My formative carp-fishing years were spent on an Essex pit which ran the length of an enormous industrial waste tip, and this was the source of some innovative bite-indication materials. The most memorable was the cistern alarm. This was an upturned toilet cistern placed in the margin with the down-pipe hole facing up. Rod rests were placed fore and aft so that the line between the rod’s butt and second rings could be pulled down and tensioned by a large stone finely balanced on the lip of the down-pipe hole. When the line tightened the stone tipped and plunged resoundingly into the water within the cistern – ker-bloosh! 

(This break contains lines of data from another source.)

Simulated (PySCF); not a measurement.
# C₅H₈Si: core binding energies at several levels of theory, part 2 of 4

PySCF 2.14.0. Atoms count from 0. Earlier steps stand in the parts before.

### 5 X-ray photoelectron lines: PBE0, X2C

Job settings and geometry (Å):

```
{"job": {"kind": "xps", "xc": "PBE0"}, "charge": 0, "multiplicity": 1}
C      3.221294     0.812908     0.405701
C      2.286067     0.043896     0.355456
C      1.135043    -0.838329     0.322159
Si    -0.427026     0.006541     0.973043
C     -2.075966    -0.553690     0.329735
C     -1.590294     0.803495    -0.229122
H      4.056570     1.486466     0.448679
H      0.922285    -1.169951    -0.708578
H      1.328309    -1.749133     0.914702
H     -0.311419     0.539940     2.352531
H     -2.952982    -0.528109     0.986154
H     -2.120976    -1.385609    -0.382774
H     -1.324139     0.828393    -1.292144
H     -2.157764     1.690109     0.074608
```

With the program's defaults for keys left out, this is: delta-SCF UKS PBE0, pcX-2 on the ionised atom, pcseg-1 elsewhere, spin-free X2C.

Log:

Jam jars were always good for sheltering bottle-top bobbins from the wind but they couldn’t actually prevent them rising up and out, so a plug of high density foam was stuffed into the butt eye to limit drag. But this was tricky: too loose and the desired effect was lost; too tight and any self-respecting fish would feel the resistance and drop the bait. Later, the John Roberts run-clip would do a better job of keeping the line taut while permitting the bobbin to hang or lay undisturbed. 

I wonder if the latest generation of hi-tec carpers are aware of the trials and errors of their forefathers not so very long ago. For a couple of decades or more, they experimented with all manner of contraptions and gizmos in an attempt to create a sensitive system impervious to drag, wind and false alarms. There was the magnetic Squezy bottle top we somewhat mysteriously ‘anchored’ a few inches above a like-minded magnet in the grass; the clip-on swinger whose heart was in the right place but was never much good; the pile of pennies and OXO tin alarm…

Superb washing-up liquid – but no good for bobbin enthusiasts…

A couple of years ago I wrote (perhaps naively) to the ‘Customer Relations Department’ at Procter & Gambles, makers of the famous Fairy Liquid. I wanted to know if they might have a box of old style bottle-tops gathering dust at the back of a warehouse somewhere in West Thurrock; the new style closures which snap shut flush to the main body were, I explained, useless for anglers like me. I even drew them a couple of annotated diagrams which clearly illustrated the benefits of the old looped bottle top and the failings of its successor but, naturally for these impersonal times, I received no reply. Sadly, I have but a very small handful left in the zip-up, secure, inner-pocket of my fishing jacket: they are gold dust. 

What else? I dunno…over to you? What novel indicator systems did you invent?